Quite frankly if the exhaust gas would stop a bullet, you would expect that the exhaust from a jet engine would also turn a heat-seeking missile, which is not nearly so fast or dense. Turning your exhaust towards an incoming missile is not a recommended strategy. And no, the argument that the missiles are continuing to thrust won't work since the missiles are typically at terminal speed by the time of engagement.

I forgot the link for the engine simulator in my last post: http://www.grc.nasa.gov/WWW/K-12/airplane/ngnsim.html

I have to be honest and say that I don't know which of the two posed arguments here makes more sense, however I like that solveer is providing formulas and numbers, and he/she seems to have a logic that makes more sense to me. But, again, I greatly appreciate all of the input for what is ultimately an abstract question. But there's nothing wrong with flexing the brain muscle!

On the point of the heat-seeking missile, please consider that in the original posed question/problem that the engine is stationary and not in-flight. If the engine were in-flight and traveling at 500 mph (223m/s), would that velocity/energy not need to be subtracted from the plume's energy when tackling the question of how it would effect the missile? Plus, I don't think that the fact that the missiles are at terminal velocity negates the fact that they are continuously thrusting. At terminal velocity the missile is no doubt gaining on the aircraft. The force of the engine would slow the missile, no doubt, but because it continues to thrust it can push through the plume (though I bet it has to compensate some).
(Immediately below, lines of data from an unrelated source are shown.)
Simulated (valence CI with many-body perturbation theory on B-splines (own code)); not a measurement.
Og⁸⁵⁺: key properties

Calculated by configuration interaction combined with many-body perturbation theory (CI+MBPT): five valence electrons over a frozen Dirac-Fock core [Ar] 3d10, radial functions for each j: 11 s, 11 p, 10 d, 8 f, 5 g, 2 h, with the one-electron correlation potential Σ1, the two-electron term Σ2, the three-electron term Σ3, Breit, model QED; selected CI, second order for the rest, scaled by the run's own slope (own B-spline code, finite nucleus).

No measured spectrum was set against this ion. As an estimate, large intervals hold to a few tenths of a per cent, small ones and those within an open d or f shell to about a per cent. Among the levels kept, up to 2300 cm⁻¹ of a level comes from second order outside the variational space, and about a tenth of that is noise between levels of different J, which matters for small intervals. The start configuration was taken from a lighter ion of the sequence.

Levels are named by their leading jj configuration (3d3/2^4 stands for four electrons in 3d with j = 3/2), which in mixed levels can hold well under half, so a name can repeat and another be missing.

Originally Posted by DuckWurth

require experimentation to know for sure... ultimately an abstract question

No way. My first thought was fish ladders. You only get one try.

I think the thought experiement has been somewhat exhausted at this point. I'm still not sure though if the answer has been found. I took another look at the post and the only place I see a large amount of uncertainty is the equation for drag of the bullet. Obviously the velocity profile is unknown but my experience tells me that a large engine like that of a 747 will have a very long exhaust plume. Not nearly the velocity at the exhaust, but possibly quite high velocity anyway at a distance of 100m (~100yds). Just take a look at how far back other airplanes stay when a 747 takes off!
But that said, I agree that it 'could' be.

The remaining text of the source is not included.